Hello, I live in Dallas area and have been trying out Greek/Mediterranean food before my upcoming trip to Greece. Most restaurants I visited play sad music (like singing sad song in crying voice). Is this the norm in Greece?
I don't think there is any "norm" everyone could agree on that would define which music is to be considered "sad". :-)
Also, your question makes wonder what is going to happen if we were to tell you yes, all Greek restaurants constantly play sad music: Would you cancel your trip? Would you live on grocery food?
Simple: next trip to an authentic Greek restaurant in Dallas area why not ask the people working there what is the music that is playing and "is this the norm in Greece."
Of course they only play sad music. Everyone knows that you eat and drink more when you're sad.
It's to keep the plate smashing to a minimum.
They are playing ballads, as opposed to the more lively songs, because it adds to the ambiance without being intrusively noisy for the diners. Since I don't speak Greek, I have no idea if the lyrics are sad or not.
If their music bothers you, pop in your earbuds and listen to your own playlist. Just kidding. Don't do that unless you're dining alone.
No, no, no. That is not the norm. In fact I cannot remember much music being played in any Greek restaurants. There are a whole lot of other things that could, you should be worrying about instead of background music.

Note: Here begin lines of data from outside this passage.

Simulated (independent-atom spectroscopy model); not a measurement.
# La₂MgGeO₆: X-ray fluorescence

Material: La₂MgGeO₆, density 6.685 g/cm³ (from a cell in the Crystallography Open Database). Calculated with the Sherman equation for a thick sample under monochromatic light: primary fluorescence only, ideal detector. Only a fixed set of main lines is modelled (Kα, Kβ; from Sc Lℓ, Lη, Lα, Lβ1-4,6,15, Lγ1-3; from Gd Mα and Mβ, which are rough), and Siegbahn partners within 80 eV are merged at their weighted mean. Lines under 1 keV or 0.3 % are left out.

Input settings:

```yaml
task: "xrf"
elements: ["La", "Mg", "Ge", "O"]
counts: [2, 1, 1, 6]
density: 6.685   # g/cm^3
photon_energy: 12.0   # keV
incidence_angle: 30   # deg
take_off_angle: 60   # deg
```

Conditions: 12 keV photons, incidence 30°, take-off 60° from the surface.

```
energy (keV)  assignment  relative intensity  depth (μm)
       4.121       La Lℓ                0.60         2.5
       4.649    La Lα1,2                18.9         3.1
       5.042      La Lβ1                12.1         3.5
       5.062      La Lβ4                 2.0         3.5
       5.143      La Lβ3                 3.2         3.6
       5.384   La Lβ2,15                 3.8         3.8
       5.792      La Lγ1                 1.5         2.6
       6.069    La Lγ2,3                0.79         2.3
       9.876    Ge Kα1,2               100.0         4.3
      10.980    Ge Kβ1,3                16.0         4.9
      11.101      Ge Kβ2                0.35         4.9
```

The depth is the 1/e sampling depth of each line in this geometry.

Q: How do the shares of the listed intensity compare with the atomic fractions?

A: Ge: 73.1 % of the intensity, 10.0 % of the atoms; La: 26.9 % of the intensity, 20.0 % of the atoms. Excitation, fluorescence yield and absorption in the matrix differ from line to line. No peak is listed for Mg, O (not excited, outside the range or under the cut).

Most Greek restaurants only play the Sirtaki anyway, which is the Americanized version of a Greek folk dance, allegedly invented for Anthony Quinn who could not get his feet around the 7/8 beat of the authentic Greek folk dance they originally intended for Alexis Zorbas. :-)
Hi tara -- I understand your puzzlement ... I also encountered this before going to Greece. NYC and Philadelphia each have large greek-american communities, and each has a hour on public TV sponsored by area greek Merchants ... videos of Greek scenes, and of local church festivals, AND old videos from Greek TV of Athens nightclub scenes, where they play this minor-key music, with wailing singers. WHAT in the heck? I said, I thought Greeks were HAPPY people, "Never on SUnday," etc etc. This music is called "rembetika," very Near-Eastern, the "blues" of the downtrodden, lots of sadness,crime, loss etc.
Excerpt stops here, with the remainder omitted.